Chesterfield in 1837
CHESTERFIELD, a parish, municipal borough, and market-town in the hundred of Scarsdale, Derbyshire, 132 miles north by west from London. The parish of Chesterfield, which contains several chapelries, hamlets, and townships, has an area of 13,160 acres, with, in 1831, a population of 10,688, which is an increase of 1,498 on the census of 1821. This is attributed, principally, to an increase of collieries and iron works. The population of the borough of Chesterfield in 1801, was 4,267 ; in 1811, 4,476 ; in 1821, 5,077 ; in 1831, 5,775. Two rivulets, the Hyper and Rother, run past the town.
Chesterfield is conjectured, from its name, to have been a Roman station. At the Norman survey (Domesday book) it was an insignificant place. The town received various privileges from King John, but was not incorporated till the reign of Elizabeth. Under the Municipal Corporations' Act, it is governed by four aldermen and twelve councillors, but is not divided into wards. The limits of the borough are co-extensive with the township. which is about four miles in circumference.
The town is lighted under an act passed in 1825. In and near the town there are silk, lace, and pipe manufactories, potteries, and iron foundries.
Chesterfield Church, erected during the thirteenth century, is a beautiful and spacious edifice. The spire is remarkable from being crooked. This crookedness, which was supposed to be merely apparent, has been ascertained to be real, by actual measurement. The bulging out of a portion of the middle of the spire causes the ball on the summit to deviate from the perpendicular six feet towards the south, and four feet four inches towards the west. The spire is 230 feet high. Its crookedness may be the result of some accident (perhaps the effect of lightning) which is not recorded.

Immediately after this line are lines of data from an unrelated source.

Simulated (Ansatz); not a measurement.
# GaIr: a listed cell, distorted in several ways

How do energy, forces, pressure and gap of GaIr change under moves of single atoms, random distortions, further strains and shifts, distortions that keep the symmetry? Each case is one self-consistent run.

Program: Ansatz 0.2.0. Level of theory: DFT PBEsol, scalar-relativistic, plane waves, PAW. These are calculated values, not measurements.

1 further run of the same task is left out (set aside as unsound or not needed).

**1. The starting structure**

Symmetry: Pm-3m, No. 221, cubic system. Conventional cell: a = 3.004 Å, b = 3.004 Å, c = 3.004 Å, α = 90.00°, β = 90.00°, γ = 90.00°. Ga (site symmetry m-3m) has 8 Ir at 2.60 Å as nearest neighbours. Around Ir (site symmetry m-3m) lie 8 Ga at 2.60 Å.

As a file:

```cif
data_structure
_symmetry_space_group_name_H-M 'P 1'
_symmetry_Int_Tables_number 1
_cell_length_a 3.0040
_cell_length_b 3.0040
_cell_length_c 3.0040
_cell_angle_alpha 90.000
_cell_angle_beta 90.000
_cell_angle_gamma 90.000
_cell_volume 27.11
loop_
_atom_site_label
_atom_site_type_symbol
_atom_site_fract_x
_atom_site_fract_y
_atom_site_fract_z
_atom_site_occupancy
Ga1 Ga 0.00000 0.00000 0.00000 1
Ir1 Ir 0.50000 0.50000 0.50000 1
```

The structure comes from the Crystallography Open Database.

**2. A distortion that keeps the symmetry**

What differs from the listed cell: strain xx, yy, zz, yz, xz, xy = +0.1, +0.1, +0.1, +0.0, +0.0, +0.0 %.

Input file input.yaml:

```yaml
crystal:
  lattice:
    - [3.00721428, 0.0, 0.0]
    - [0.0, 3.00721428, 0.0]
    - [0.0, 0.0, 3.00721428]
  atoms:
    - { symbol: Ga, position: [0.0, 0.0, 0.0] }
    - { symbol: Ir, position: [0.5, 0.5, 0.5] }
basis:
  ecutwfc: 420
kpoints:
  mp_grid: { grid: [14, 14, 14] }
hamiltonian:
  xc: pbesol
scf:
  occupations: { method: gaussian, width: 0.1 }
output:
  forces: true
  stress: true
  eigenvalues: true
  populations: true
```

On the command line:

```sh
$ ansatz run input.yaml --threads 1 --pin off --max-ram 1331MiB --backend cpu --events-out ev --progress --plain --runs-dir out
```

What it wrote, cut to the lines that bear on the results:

There were in 1835 twenty-six daily and Sunday schools in the town of Chesterfield. A grammar or free-school, founded in the reign of Elizabeth. and formerly well attended, has been closed since 1832. It was under the management of the corporation. There are various public and benevolent institutions, and a liteary and philosophical society in the town.
The Chesterfield Canal, which commences in the tideway of the Trent, after a course of forty-six miles, terminates at Chesterfield. This canal was planned by Brindley. It has sixty-five locks, and is carried through two tunnels, one of which is 2,850 yards long. The North Midland Railway, between Derby and Leeds, will be carried past Chesterfield.